Performance-tracking technology has been used across nearly every sport, at practically every level, for some time now. Devices can be as basic as a stopwatch in swimming or track, a radar gun in baseball or a smartwatch that tracks the heart rate of athletes in any sport. On the opposite end of the spectrum, the tech may be as advanced as a LiDAR-based tracking system such as Sportlight’s.
Sports-science technology has developed to the point that athletes can track and gain access to reasonably useful performance and kinetic data using only a smartphone. But for some sports, the highest reaches of modern performance tracking remain – for now – beyond the grasp of even the most progressive, leading-edge technology. An example (and one that might surprise you) is hockey.
Football to Hockey: A Flawed Parallel
Football, or soccer, has been an early adopter and an innovation leader in its embrace of performance-tracking technology. For instance, Sportlight is an insights provider and player tracking solution for nearly every Premier League club, providing dynamic movement data for every athlete on the pitch and processing that data in a manner that empowers practitioners and coaches to make more informed decisions and build more effective training and rehabilitation programs. Perhaps you’ve seen another sport featuring a long, flat playing surface with opposing teams attempting to score on each other’s netted goals.

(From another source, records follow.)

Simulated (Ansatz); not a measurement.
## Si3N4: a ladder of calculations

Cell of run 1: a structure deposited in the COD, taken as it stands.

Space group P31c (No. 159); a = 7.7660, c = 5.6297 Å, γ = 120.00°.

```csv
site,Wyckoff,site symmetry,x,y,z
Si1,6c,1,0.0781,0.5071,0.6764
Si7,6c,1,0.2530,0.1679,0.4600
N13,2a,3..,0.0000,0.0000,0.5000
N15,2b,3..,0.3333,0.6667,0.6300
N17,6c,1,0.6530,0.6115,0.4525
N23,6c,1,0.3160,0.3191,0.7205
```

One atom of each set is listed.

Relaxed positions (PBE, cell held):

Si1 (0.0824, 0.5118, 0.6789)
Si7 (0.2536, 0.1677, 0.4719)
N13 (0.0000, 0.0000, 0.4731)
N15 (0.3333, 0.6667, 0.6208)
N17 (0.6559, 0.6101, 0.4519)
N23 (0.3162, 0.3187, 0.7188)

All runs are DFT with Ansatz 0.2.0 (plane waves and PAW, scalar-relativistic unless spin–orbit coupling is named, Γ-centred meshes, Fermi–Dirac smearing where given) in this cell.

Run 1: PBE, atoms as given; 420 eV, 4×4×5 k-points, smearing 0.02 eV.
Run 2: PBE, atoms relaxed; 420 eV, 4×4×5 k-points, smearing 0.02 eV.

You can probably imagine where we’re headed with this: If football is at the top of the performance-tracking food chain, so to speak, why can’t the same (or similar) technology be easily transferred to hockey? The simplest answer is, it’s complicated. But that doesn’t explain much, and doesn’t help solve hockey’s current performance-tracking challenge.
Technology, Data and Demand: The Next Step for Hockey
At Sportlight, we’re working on solutions that can be easily integrated into the sport, and we’re optimistic that we are closing in on a breakthrough in that regard. There is something of a chicken-or-egg element to the issue, in that the lack of access to advanced tracking technology in hockey has stunted the growth of and demand for performance data in the sport. In turn, that can create difficulties or delays in the innovation of useful sport-specific tech. For example, we know – after years of observation, research, trial and error, and technological development – what “good” running looks like. We understand optimal gait, the general limits of torque on the joints and the inconsistencies and imbalances that represent risk factors to athletes on the pitch.
But what does optimal stride length look like? What is the best approach to load management in hockey? Presumably, there are optimal angles, force ratios and training limits, just as there are in football and other sports – but we don’t yet have the same amount of data in hockey to make more than reasonable assumptions and educated guesses about appropriate thresholds and best practices right now.
The good news: With the benefit of artificial intelligence and the collective knowledge earned over years of tracking-tech development, the iterative process continues to get faster. As practitioners, coaches and executives in hockey become more familiar with performance data and tracking technology, and as demand for those tools and the information they gather peaks, the more targeted hockey-specific innovation can become – and the sooner that dynamic, high-quality insights can be accessed by hockey clubs to inform their training programs and tactical decision-making.